White House considers review of spy programs


The White House is considering a top-to-bottom review of U.S. spy programs to determine problem areas and where changes should be made, U.S. officials said on Tuesday.

CIA Director George Tenet several weeks ago proposed to President George W. Bush that a review be conducted across the entire intelligence community, which includes the Central Intelligence Agency and the National Security Agency.

Bush has not yet signed off on it, but was expected to make a decision in the near-term, officials said.

“The intelligence community is interested in determining what their collection capability needs are going to be for the 21st century,” an administration official told Reuters.

“If and how the intelligence community will be tasked to undertake a review of its capabilities and future requirements is currently under review,” the official said on condition of anonymity.

The review would encompass everything including budgets, intelligence policy, intelligence gathering capabilities, structure, organization, and where spies are deployed.

Congressional committees that have oversight over U.S. intelligence programs also have been pushing for such a review to make sure funding was being spent wisely.

The U.S. intelligence budget is classified, but experts have said it was probably about US$30 billion for the current year, and was expected to be higher for the new fiscal year that starts Oct. 1.

“There is a strong feeling that the intelligence community has been underinvested for quite some time and that in order to properly assess the best way to invest, a full review of the structure, capabilities and needs of the community should be entertained,” a congressional source told Reuters.

The National Security Agency, which conducts eavesdropping operations through spy satellites and listening posts around the world, has been criticized for not being in tune with the latest technological advances.

The CIA now finds it needs to keep tabs on a growing number of areas around the world compared with its previous main focus on the Soviet Union before it collapsed.

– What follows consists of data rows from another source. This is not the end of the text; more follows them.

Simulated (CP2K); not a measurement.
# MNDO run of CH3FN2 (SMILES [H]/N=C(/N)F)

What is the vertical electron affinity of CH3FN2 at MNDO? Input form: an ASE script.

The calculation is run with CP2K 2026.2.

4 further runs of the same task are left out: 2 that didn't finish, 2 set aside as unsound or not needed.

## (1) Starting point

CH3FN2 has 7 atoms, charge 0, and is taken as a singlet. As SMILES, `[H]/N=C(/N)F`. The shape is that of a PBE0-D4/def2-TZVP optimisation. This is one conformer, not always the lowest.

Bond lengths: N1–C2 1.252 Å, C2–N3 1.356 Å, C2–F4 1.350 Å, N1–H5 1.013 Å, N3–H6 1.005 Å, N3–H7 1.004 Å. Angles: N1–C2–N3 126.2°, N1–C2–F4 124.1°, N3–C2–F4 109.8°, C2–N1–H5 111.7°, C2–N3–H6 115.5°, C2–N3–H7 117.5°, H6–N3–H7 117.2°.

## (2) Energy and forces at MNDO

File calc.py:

Congress has also been pushing U.S. intelligence agencies to improve turning the vast amount of information they gather into a form that is more useful for policymakers.

At an unrelated Senate hearing on Tuesday on domestic terrorism, Sen. Pat Roberts, a Kansas Republican who is a member of the Senate Intelligence Committee, said: “Our collection efforts are quite good, but the analysis leaves a great deal to be desired.”

Another U.S. official, on condition of anonymity, said the proposed intelligence review would come at a helpful time. “What better time than the start of a new administration to see how the community should be organized, structured and see if it can be improved upon,” the official said.